Ah, that's interesting. When you contrast that with Satoshi's November 2008 e-mail, where he clearly explained how 100 MB blocks were no problem, and how users would use SPV clients ; and when you see that Hal Finey was the one pushing for the 1 MB limit according to some, we now see that Hal Finey finally took power over Satoshi. Hal Finey is writing here exactly the same objection that Satoshi already replied to in November 2008: "of course we don't send all transactions to all users".
Satoshi never had any doubts about the scaling non-problem from the beginning. Most users simply didn't need the block chain, and that's exactly why he introduced the SPV possibility with the Merkle tree - otherwise there's no need for a Merkle tree structure in Bitcoin ! The very single only reason Satoshi invented the ordering of the blocks in a Merkle tree, is that this allows SPV. If blocks are to be used as a whole, you can simply calculate a single hash of the entire block. Nowhere else do you need any Merkle tree. The Merkle tree is a way to have a minimal number of steps of verification of presence of a piece of data in a block, and really becomes useful only when blocks are very large.

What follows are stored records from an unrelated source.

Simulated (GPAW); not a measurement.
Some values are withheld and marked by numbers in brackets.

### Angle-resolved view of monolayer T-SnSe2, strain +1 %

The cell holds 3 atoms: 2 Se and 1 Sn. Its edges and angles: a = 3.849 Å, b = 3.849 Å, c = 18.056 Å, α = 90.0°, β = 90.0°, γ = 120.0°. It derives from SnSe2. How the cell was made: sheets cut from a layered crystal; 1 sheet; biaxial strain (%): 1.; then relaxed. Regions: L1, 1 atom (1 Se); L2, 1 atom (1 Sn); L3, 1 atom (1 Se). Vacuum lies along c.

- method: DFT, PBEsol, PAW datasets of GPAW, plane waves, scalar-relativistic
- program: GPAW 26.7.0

Otherwise you could even resort to a sub-list, that is, a block is a linear list of transactions, and to each transaction corresponds a hash, that can itself be included in a hashed linked list of "hash blocks" all the way to the block header, containing the hash of the last "hash header". The problem is that this list goes as N, when N is the number of transactions in a block. A Merkle tree does the same, but the depth goes as log2(N). This becomes a significant thing when N becomes very large, that is, when blocks become very big. For 1MB blocks, with some 2000 transactions in it, this is not yet very significant. If, in order to check that a given transaction T is in a given block, you need to get that famous "linked list" with 2000 entries, to see that your transaction T was indeed, in the K-th entry of those 2000 entries, that's still very feasible. However, for a block of 100 MB, looking in the list of 200 000 entries, or looking in a path of the Merkle tree, only 18 steps deep, is a hell of a difference.
So from the very start, Satoshi designed bitcoin as a very big block system, of which only mining nodes need to have the full data burden, and of which all other users use SPV and connect to one of these nodes.
The SPV system that satoshi described involves fraud proofs, which are proofs that miners did not commit fraud. However we have no such thing today. From the paper (emphasis mine):
While network nodes can verify
transactions for themselves, the simplified method can be fooled by an attacker's fabricated
transactions for as long as the attacker can continue to overpower the network. One strategy to
protect against this would be to accept alerts from network nodes when they detect an invalid
block, prompting the user's software to download the full block and alerted transactions to
confirm the inconsistency
Satoshi realizes that SPV is not secure, and that some method must be implemented in order for SPV nodes to know that they are not being defrauded, e.g. by full nodes giving them some alert. But the Bitcoin network does not support such a thing, so Satoshi's "SPV vision" does not work until such proofs can be made and be provably sound (i.e. you can't fake a proof).